# Use a Pugh Matrix to Compare Choices

Posted by on Feb 6, 2022 in Pugh Matrix | 0 comments

A Pugh matrix is a business analysis tool used to objectively compare choices.  It is a useful technique to identify which concepts are the most important to pursue. The matrix helps you rank concepts or potential solutions, using weighted criteria that are important to your project and/or organization.

The attached diagram shows an example.  Here we have three concepts that are compared to the current baseline concept using eight different evaluation criteria shown on the left.  Each criterion is weighted based on customer feedback and you can see that size, weight, and cost are given a weight rating of 9.

Since the baseline concept is used to compare the others, any proposed concept that compares equal to the baseline is given the designation S.  A concept that is not equal to the baseline is given a minus (-) and one that is superior or better than the baseline is given a plus (+).  The summary at the bottom shows how each of the proposed concepts compares to the baseline.  Concept 1 has a +20 compared to the baseline.  Looking more closely at how that was calculated, we see the following:

Each of the +’s is added together taking into consideration its weight.  In this case for concept 1, the total is 21 pluses.  Since there is also one minus, the total score for concept 1 is 20.  Each concept is compared in a similar manner and the total scores for each is shown in red in the upper diagram.

Sometimes the first time concepts are ranked, no clear winner emerges. When this occurs, it is time for the team to re-examine both the requirements and the concepts. Make sure that all relevant requirements have been captured and ranked. Sometimes it also helps to look at the concepts and see if any features of one concept also apply to others. The Pugh technique has been referred to as a method to torture the concepts to force them to reveal their differences.

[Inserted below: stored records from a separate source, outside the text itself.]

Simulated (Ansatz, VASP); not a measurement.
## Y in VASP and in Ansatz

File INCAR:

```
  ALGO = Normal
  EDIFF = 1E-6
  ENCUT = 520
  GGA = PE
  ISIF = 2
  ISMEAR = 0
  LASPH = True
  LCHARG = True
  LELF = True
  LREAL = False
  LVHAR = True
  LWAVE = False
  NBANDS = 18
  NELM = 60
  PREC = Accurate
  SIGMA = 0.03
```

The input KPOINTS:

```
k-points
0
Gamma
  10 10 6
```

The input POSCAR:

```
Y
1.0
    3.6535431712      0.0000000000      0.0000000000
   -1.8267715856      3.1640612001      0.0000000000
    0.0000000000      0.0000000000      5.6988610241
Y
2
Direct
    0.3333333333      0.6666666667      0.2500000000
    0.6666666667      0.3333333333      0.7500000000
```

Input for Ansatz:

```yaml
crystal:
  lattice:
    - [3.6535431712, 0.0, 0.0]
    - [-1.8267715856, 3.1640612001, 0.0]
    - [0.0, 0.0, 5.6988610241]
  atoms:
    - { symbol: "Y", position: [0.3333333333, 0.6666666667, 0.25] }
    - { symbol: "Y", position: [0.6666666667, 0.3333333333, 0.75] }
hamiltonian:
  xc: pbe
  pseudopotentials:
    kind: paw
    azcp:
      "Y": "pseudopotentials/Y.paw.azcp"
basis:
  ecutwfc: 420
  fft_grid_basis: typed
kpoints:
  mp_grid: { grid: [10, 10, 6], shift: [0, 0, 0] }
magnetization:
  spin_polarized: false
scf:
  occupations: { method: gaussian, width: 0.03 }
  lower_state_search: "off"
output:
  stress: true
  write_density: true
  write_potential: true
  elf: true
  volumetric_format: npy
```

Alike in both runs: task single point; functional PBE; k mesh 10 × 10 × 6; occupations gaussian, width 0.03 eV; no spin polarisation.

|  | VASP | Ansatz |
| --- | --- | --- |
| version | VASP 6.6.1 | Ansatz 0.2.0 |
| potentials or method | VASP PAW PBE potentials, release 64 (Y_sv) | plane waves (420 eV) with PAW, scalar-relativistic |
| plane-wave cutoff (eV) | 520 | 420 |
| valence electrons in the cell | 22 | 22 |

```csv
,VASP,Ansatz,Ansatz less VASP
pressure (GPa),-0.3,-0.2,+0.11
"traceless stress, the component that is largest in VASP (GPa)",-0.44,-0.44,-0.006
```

The real power of Pugh analysis is not in “choosing a winner” but instead is in identifying strengths and weaknesses so that you can build a hybrid concept that incorporates the best features of all. You should use the Pugh matrix to mine the opportunities – “How can I incorporate the demand voltage old performance of concept 3 into concept 1?”  This may require additional rounds of concept generation to come up with new ideas.